When you trade in the direction of the positive swap, you are effectively trading in the direction of the fundamentals. Interest rates rise as an economy gathers pace, and decline when an economy slows down. Since a growing economy will ultimately result in inflationary pressures and interest rate rises, it makes good sense to buy the currency. When the bought currency is paired with a counter currency where interest rates are declining or flat, you have a carry trade that will contribute interest earnings to your account balance. Admittedly, daily interest earnings will be relatively small, but they do make a contribution.
The main reason I trade in the direction of the positive swap is that it aligns me with the underlying fundamentals. This gives me greater ability to filter out all but the most relevant technical signals, and greater confidence to follow selected technical signals because I know that there is a fundamental logic behind such signals. Let me give a comparison. If you blindly follow technical signals you will ultimately buy or sell regardless of the underlying fundamental picture, however, if the fundamentals indicate currency strength, you will do far better to enter on technical buy signals only, and ignore technical sell signals. Conversely, if the fundamentals indicate currency weakness, you will do far better to enter on technical sell signals only, and ignore technical buy signals.

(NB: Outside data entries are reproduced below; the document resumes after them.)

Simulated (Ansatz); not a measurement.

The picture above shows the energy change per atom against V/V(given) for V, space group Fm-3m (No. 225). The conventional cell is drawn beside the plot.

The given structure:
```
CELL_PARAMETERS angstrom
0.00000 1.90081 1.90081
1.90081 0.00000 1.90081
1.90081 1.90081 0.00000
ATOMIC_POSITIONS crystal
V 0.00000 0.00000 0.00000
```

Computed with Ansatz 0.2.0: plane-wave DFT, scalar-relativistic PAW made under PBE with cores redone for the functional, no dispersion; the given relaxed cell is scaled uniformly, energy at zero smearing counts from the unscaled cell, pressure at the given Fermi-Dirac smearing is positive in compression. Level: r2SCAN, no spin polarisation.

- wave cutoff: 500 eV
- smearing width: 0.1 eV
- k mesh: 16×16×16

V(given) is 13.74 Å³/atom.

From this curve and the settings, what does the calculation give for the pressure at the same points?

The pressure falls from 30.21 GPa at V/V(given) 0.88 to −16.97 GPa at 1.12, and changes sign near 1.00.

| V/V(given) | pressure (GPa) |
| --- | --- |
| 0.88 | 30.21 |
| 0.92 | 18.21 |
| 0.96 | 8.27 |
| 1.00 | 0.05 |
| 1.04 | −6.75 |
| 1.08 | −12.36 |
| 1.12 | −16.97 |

Tactical carry trading means that I only trade in the direction of the positive swap and that I am prepared to hold for as long as possible to maximise interest earnings, but I will close the position the instant price action begins to move against the position. Hence, I collect both interest earnings and capital gains along the way, whilst ensuring that I only trade in the direction of the underlying fundamentals. My results speak for themselves.